Herodotos on Aristeas’ account of his journey

And Aristeas son of Kaustrobios, a man of Prokonnesos, composed verses saying he reached the Issedones while seized by Apollo; and dwelling above the Issedones, the one-eyed Arimasps-men; and above them, the gold-guarding griffins; and coming down from them, the Hyperboreans by the sea; [and that] all of these except the Hyperboreans, beginning with the Arimasps, were always attacking their neighbors; and the Issedones were being forced out of their country by the Arimasps; and the Skythians by the Issedones; and the Kimmerians, living by the southern [or damp, νοτία] sea, pressed by the Skythians, were abandoning their country. Thus this [story] also doesn’t agree with the Skythians about their country.

Author: Herodotos

Title of Work: Histories

Location in Work: 4.13

Date of Work: c. 420 BCE

Original Language: Greek (Ionic)

Original Text:

ἔφη δὲ Ἀριστέης ὁ Καuστροβίου ἀνὴρ Προκοννήσιος, ποιέων ἔπεα, ἀπικέσθαι ἐς Ἰσσηδόνας φοιβόλαμπτος γενόμενος, Ἰσσηδόνων δὲ ὑπεροικέειν Ἀριμασποὺς ἄνδρας μουνοφθάλμους, ὕπερ δὲ τούτων τοὺς χρυσοφύλακας γρῦπας, τούτων δὲ τοὺς Ὑπερβορέους κατήκοντας ἐπὶ θάλασσαν. τούτους ὦν πάντας πλὴν Ὑπερβορέων ἀρξάντων Ἀριμασπῶν αἰεὶ τοῖσι πλησιοχώροισι ἐπιτίθεσθαι, καὶ ὑπὸ μὲν Ἀριμασπῶν ἐξωθέεσθαι ἐκ τῆς χώρης Ἰσσηδόνας, ὑπὸ δὲ Ἰσσηδόνων Σκύθας, Κιμμερίους δὲ οἰκέοντας ἐπὶ τῇ νοτίῃ θαλάσσῃ ὑπὸ Σκυθέων πιεζομένους ἐκλείπειν τὴν χώρην. οὕτω οὐδὲ οὗτος συμφέρεται περὶ τῆς χώρης ταύτης Σκύθῃσι.

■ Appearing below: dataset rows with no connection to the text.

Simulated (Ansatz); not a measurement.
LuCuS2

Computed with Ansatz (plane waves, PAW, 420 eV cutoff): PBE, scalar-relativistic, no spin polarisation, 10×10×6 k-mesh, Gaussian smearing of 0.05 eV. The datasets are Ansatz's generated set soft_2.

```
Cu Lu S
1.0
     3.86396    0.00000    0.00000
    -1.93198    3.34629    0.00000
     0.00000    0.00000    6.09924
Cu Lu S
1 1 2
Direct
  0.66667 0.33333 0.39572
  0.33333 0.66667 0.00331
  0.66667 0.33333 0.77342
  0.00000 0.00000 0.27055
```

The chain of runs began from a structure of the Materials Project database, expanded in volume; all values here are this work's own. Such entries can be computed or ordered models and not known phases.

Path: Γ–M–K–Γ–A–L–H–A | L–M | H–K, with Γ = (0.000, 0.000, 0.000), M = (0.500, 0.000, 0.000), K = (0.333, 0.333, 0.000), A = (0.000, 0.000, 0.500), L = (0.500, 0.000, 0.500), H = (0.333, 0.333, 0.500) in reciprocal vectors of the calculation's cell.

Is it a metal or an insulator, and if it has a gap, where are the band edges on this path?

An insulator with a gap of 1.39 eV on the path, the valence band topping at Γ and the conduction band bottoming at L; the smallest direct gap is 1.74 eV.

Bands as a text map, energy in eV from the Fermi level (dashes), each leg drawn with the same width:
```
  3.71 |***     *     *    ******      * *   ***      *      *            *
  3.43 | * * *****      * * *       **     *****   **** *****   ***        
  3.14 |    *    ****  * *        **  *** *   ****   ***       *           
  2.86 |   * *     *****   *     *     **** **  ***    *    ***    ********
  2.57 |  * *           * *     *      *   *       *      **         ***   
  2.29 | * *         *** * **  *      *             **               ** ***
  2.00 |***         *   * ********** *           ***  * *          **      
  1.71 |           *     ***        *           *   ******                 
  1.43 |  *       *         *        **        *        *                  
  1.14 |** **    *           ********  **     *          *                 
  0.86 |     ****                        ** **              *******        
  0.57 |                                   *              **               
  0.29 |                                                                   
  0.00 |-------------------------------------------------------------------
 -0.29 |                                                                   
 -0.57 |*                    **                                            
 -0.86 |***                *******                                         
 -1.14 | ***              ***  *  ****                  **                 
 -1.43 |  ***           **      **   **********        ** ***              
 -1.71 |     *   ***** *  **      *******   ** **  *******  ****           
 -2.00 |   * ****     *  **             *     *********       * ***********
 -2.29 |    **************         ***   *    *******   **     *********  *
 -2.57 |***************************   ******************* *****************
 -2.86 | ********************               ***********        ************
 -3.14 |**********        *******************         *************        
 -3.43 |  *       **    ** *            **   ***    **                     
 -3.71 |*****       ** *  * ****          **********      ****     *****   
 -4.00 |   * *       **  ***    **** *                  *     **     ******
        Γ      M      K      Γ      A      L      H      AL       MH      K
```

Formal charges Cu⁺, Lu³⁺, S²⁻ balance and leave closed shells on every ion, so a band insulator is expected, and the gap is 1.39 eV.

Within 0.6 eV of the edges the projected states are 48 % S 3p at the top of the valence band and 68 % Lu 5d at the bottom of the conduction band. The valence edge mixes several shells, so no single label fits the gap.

Reference Edition: Wilson, Herodoti Historiae

Translation Notes: It’s important when translating this text to clarify that all of the information after ‘composed verses saying’ through ‘abandoning their country’ was explicitly attributed by Herodotos to the Arimaspeia. This is clear in the Greek from the continuous use of infinitive verbs, from ἀπικέσθαι through συμφέρεται, signaling a contiguous block of indirect speech, introduced with ἔφη δὲ Ἀριστέης.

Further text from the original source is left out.